Kagemusha occurs in 16th-century feudal Japan, with financing to complete the film arranged by George Lucas and Francis Ford Coppola. Kagemusha literally means 'double' or 'shadow warrior.' It tells the tale of a thief who replaces the first-injured and then-deceased Lord Shingen Takeda so as to keep the Lord's many enemies convinced that this military genius still lives.
The American financing came about because of the scale of the final battle sequence, though even that sequence surprises us in how all that money is deployed on the screen. Akira Kurosawa was a master of surprise, among many other things. The cinematography is terrific throughout, whether for that doom-laden final battle or for an eerie dream sequence experienced by the thief or for the shadows-and-silhouettes used to indicate battle throughout.
Kurosawa also pulls off the difficult feat of giving us a movie with only one truly likable character, the thief -- and even he is a flawed creature. There's a certain elegiac quality to the proceedings as we see the warfare of the Middle Ages give way to gunpowder and cannons. But Kurosawa undercuts his elegy with both the brutal realities of combat and with the characterization of those lords and retainers still committed to the old ways: in the end, they are deluded and, in their conduct towards the thief, an ungrateful lot of upper-class pricks.

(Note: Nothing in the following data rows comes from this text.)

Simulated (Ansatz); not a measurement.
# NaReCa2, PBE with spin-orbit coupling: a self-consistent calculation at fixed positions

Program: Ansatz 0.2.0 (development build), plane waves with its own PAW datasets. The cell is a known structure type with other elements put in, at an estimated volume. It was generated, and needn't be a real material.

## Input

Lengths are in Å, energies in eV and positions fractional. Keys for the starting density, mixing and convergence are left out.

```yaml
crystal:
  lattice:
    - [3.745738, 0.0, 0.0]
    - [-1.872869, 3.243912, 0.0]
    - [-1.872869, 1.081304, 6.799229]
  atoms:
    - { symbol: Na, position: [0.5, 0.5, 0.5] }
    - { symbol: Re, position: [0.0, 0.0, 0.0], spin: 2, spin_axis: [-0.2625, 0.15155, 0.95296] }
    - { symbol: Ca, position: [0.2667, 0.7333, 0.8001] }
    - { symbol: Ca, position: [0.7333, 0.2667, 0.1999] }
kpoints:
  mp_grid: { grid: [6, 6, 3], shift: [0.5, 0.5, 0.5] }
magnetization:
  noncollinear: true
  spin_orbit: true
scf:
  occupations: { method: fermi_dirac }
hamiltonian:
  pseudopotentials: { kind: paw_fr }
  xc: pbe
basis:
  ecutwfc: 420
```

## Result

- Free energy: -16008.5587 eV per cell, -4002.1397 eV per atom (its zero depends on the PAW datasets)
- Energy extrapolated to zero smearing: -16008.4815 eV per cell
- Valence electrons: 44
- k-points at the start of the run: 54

Of Kurosawa's many films involving pre-20th-century Samurai culture, this may be the least. It's certainly the most intimate, despite that giant battle sequence. Even if the least, it's Kurosawa, which beats the best of most everyone else. Kagemusha haunts one in a more mundane way than the supernaturally tinged Throne of Blood, in a less spectacular way than Ran or Seven Samurai. But it definitely haunts, especially in its last tragic, absurd shot. Highly recommended.